Tuesday, August 08, 2006

Intuit - Into It

The Yoga Shala August Furlough Program is going remarkably well. Of course it's only been two days. And one of those days included not Ashtanga, but rather, a shameless detour to Jivamukti for some dogma-heavy, vinyasa-light posing. But still, I'm waking up early, I'm getting my errands done and managing to squeeze in some teaching, and I am practicing yoga.
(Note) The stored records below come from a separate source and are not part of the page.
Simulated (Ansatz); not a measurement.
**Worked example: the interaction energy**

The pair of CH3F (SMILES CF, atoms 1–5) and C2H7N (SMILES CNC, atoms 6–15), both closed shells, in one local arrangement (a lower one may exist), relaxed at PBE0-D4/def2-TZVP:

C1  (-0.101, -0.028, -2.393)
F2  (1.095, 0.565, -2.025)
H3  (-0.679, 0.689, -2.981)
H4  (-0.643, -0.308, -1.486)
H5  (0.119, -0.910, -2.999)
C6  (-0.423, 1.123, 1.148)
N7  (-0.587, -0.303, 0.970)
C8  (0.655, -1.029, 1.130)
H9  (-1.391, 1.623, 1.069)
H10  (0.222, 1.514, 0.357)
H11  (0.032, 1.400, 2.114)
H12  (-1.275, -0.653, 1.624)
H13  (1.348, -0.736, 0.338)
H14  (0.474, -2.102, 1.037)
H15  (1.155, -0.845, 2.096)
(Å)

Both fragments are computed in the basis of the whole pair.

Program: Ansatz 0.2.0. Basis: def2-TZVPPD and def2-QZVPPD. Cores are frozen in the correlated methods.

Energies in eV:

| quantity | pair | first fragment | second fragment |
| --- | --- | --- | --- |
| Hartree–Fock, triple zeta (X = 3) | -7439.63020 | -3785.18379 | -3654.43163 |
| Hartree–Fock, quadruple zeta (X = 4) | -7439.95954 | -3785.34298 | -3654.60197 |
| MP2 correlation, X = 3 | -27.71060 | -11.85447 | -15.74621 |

Today I happily went back to my Ashtanga practice, thrilled to experience all 60 vinyasas from the start of Primary Series through final resting pose. Today, I made an effort to stay with Sharath's breath and vinyasa count for as long as possible without having to pause the DVD (except at the end of his Surya Namaskar A so that I could add two more of A and two Surya Namaskar B's before pressing Play again). I managed to get all the way through Mari D before I pressed Pause again, at which point I re-duxed Mari A, B and C and then did D twice. Then I hit Play again and went with Sharath all the way through Supta Kurmasana, at which point I hit Pause again in order to do some deep prep work for Supta K. Of course, binding is still a long way off, but then I am so Supta Kurmasically challenged that I will probably be comfortably executing Eka Pada Sirsasana before being able to bind my damn hands in Supta K (please don't read anything into my linking to a Yoga Journal article on Eka Pada, rather than, say, Arjuna...it is not that I have gone over to the Yoga Journal side during this rebellious phase of mine; the YJ link was merely the first link that came up when I Googled the pose, what a surprise, that).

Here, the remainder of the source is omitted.